The final section is historically oriented. In "Inferentialism After Kant" Danielle Macbeth argues that the inferentialism of Brandom and Peregrin is, despite their avowals, not very Fregean insofar as the latter held that truth and representation were as fundamental as inference. This is an important point to emphasize, as inferentialism under the influence of Brandom has developed by contrast with representational and truth-conditional theories of meaning. James R. O'Shea's "Inferentialism, Naturalism, and the Ought-to-Bes of Perceptual Cognition" defends Sellars' account of perception as a suitably naturalistic story about how ordinary empirical descriptive vocabulary comes to be meaningful. In "Inferentialism and Its Mathematical Precursor" Vojtěch Kolman illustrates the sense in which David Hilbert's axiomatic approach to mathematics anticipates the development of inferentialist theories of meaning. Finally, Leila Haaparanta's "Inferentialism and the Reception of Testimony" examines the interaction between inferentialism in the philosophy of language and inferentialism in the epistemology of testimony, and argues that to accept someone's testimony is to recognize them as a certain kind of person.

The theoretical framework these philosophers have developed offers fertile ground for rethinking a range of issues in philosophy, and many of the foundational positions underlying current philosophical debate in the Anglophone world thereafter show up as optional . But inferentialism offers more than a deconstructive analysis of recent trends in different parts of philosophy. It also provides a framework with its own explanatory virtues and challenges.

One of those challenges concerns just how to think of inferentialism. For the term will be used a bit differently when applied to logicians and philosophers of language, or epistemologists and philosophers of perception. In a movement as varied as this it can be hard to know how to survey the field. This volume does that well. What is lacking is a sense of the whole as a whole. But one cannot fault the editors for not providing that unifying conception, as it is not clear there is one.
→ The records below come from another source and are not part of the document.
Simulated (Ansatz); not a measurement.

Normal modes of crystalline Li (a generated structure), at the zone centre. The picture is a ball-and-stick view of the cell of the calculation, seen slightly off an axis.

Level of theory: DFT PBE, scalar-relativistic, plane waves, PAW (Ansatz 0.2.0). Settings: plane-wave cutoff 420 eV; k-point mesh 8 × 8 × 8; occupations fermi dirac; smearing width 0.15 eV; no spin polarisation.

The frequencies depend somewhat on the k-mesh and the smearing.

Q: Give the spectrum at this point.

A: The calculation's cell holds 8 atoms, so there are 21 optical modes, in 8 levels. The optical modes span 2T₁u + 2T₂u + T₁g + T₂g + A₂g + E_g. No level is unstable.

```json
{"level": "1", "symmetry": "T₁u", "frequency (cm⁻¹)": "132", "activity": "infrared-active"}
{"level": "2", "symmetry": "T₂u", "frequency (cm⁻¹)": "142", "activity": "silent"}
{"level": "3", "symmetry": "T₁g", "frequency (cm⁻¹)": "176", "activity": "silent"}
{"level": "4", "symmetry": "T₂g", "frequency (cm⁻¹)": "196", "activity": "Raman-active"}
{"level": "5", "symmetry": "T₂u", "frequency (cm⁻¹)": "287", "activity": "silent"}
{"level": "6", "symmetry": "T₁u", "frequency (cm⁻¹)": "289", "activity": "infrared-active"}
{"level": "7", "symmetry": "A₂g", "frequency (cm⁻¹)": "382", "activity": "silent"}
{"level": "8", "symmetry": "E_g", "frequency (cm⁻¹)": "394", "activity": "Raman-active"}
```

Nevertheless, it is often useful to take several otherwise disparate ideas and think them together under some new more general understanding of them as species of this new genus. As Peregrin (2014, p. 22-3) emphasizes, it is to our benefit that we have general concepts under which to subsume particular ones, for by doing so we compress information into more manageable loads. Where falling under any terms F 1 to F n suffices for falling under the term K, and where falling under K entails falling under each of G 1 to G m , in the absence of K a language that encoded these relations would have to specify inferential links from each F i to each G i . With K, however, there need only be the inferential links from each F i to K, together with those from K to each G i . The result is that a language including K can make do with n + m inferential rules whereas without K, and with the same expressive power, a language requires n 𝗑 m rules. Toward the end of forging a more precise understanding of inferentialism, then, it may help to think about how to characterize inferentialism in general terms even if, as yet, there is no clear sense what the genus is.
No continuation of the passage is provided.